Meeting in the Middle

 My approach is [often] to help people to unlearn some of the bad habits of academic writing. Recently, though, I've realized that the first goal is to gain some useful habits to get by on. So the student at an early stage still does not have a bad academic style to unlearn. They have a non-academic style, for example, or barely master the basics. 

*Students who write in short sentences or paragraphs and can't develop an idea in a fluent paragraph. 

*Students who write the way they talk. 

*Students with inadequate Spanish language skills.   

A little bit of academic pomposity would be an improvement in some cases. My own style is formal, but then with enough informal touches to make a nice point once in a while. That is different from someone who simply doesn't understand the difference between formal and informal registers, or has no experience with the former.  

We can meet in the middle perhaps: the middle would be a formal yet plain and clear style,  one without any particular flair or elegance but that didn't call attention to itself. 


Leslie B. said...

I've decided the worst habit is the fetichization of the thesis statement. Every case of writer's block I've had has had to do with having rushed to thesis statement and then realizing it's not a good one, but trying to still write to it due to having a deadline.

My student is now trying to do that. His original thesis was: García Márquez must have been under the influence of liberation theology avant la lettre because his work from the 50s indicates he is willing to take Christian principles seriously but critical of the Church. I said it wouldn't take LT to have those attitudes, it was a weak thesis. Now he's looking for another one. He keeps insisting on coming up with a thesis before doing the research. I keep trying to get him to decide what he's interested in, or to choose an area of focus: is it theology he is interested in? base communities? literature? politics? yet he can't decide, but instead keeps coming up with outlandish theses not based in knowledge of subjects. I am blaming his AP English teacher, and wish he had not gone to such a "good" high school.

Jonathan said...

You'd like my colleague Araceli. She says the same thing. In my intro to lit class I've given up on the thesis sentence. They invariably say that the poet uses rhyme and personification to create a great poetic message. My grad students can't come up with a thesis so expecting it a lower level...

Thomas Basbøll said...

This frustration with thesis statements intrigues me. I used to have a similar aversion to the role of the "research question", but my complaint was about the way it continued to dominate the writing process long after it had been answered. You seem to have the opposite problem. The thesis statement dominates the research process!

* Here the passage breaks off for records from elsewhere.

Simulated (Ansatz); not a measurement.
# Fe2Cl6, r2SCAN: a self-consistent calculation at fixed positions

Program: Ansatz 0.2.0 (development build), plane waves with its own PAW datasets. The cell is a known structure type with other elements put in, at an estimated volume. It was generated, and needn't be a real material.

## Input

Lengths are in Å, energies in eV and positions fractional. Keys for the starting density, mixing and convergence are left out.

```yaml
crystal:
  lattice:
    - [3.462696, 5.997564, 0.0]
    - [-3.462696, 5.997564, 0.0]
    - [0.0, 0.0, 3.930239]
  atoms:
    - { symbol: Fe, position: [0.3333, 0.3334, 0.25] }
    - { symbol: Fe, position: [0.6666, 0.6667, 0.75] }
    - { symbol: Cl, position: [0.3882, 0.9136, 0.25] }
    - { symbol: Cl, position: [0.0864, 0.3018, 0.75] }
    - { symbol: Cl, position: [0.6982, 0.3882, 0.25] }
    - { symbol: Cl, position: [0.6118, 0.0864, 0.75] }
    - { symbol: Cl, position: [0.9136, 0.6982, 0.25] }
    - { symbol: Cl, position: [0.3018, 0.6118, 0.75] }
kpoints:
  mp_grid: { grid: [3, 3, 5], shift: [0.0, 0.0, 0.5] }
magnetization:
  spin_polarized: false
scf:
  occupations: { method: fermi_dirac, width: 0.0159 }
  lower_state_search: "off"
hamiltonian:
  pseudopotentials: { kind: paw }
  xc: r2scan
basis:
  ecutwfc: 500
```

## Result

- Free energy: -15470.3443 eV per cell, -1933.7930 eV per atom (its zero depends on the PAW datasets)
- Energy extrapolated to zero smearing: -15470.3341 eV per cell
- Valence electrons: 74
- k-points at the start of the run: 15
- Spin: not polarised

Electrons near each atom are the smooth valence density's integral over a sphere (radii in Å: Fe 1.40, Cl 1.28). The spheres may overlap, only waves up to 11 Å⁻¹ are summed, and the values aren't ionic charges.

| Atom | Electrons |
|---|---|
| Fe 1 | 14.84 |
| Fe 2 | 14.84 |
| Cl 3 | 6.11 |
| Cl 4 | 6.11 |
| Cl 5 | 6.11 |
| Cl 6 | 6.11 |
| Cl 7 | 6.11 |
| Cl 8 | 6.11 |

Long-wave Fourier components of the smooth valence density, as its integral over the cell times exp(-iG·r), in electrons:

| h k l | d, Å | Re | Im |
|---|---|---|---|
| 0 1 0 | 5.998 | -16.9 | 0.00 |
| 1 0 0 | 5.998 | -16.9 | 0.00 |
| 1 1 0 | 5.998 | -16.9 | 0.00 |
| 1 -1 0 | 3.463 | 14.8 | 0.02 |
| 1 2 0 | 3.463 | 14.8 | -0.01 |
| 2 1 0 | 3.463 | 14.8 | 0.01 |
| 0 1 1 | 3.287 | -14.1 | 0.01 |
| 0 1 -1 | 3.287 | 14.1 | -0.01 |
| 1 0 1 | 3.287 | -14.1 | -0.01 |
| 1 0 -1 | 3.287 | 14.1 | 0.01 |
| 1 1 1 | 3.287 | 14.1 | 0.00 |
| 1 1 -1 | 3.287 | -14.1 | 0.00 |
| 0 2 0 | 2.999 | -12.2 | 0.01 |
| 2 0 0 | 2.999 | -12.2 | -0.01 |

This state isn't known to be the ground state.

I'm going to have to think some more about this. I do tell students to come up with a thesis statement before they write -- but also a line of argument to support it. That is, they should do the research before they arrive at a thesis. Once they do, I have some ideas about how to complete the sentence "This paper/thesis shows that ..." Maybe it's all about how that sentence is completed?

Jonathan said...

It's more that the thesis statement is premature. You set out to prove something and don't notice when your additional research and thinking undermine your central idea, so you try to force it.